The Cannes Film Festival kicks off again on Wednesday and, as I have for the past three years, I’ve tried to find as many posters (or at least digital keyart) for the 18 films in competition. When I did this last year, one of the four films that had no key art at all was Nebraska, the poster for which ended up being my favorite poster of 2013. This year, of the no-shows, I’m holding out the best hope for Mike Leigh’s Mr. Turner (not that Leigh posters have a great track record, but this being a film about England’s greatest painter...).
The 2014 stand-out for me so far is the poster for the film I would most love to be seeing if I were in Cannes this year: Nuri Bilge Ceylan’s Winter Sleep. This striking mixture of painting and photography is based on an illustration titled “Despair (the Mad Musician)” for a Dostoevsky’s short story Netochka Nezvanova by Russian artist Ilya Glazunov.

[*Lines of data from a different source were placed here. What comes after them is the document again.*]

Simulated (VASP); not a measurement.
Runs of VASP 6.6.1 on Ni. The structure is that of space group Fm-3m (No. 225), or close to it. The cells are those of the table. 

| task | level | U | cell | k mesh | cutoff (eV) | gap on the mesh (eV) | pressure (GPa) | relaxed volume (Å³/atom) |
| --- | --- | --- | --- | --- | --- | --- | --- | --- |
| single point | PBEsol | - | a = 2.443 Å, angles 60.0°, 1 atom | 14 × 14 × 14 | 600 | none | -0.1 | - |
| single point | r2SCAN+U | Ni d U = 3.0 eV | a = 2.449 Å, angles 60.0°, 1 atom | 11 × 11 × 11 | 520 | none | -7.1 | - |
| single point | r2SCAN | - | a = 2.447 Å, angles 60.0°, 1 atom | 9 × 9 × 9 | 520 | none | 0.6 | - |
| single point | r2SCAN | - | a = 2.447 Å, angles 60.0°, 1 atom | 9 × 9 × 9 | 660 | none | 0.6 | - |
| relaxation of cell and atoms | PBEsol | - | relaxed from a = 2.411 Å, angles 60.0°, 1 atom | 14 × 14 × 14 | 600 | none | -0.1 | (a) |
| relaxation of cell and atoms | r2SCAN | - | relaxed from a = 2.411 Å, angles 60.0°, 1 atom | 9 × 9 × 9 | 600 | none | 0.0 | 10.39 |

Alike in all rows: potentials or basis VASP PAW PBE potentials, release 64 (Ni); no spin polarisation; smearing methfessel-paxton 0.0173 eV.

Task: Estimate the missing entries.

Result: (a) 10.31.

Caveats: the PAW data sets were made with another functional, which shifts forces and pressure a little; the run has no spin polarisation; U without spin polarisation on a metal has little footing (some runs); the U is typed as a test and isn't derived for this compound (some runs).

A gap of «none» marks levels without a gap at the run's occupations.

Another highlight is the illustrated poster for Alice Rohrwacher’s Le Meraviglie (The Wonders), an unsettling painting with the glow of a religious icon. And the creepy teaser for Bertrand Bonello’s Saint Laurent seems to promise a new twist on a recently oft-told tale. But most of the posters, as is to be expected this early in the game, are nothing all that special; with the exception of the more commercial and rather conventional posters for Ken Loach and Tommy Lee Jones’ competition entries, most are simply type slapped on photographs, place-holders for something more elaborate to come post-Cannes.
Update May 20: posters added for three missing titles.
Update July 24: finally a poster for Mike Leigh’s Mr. Turner (UK).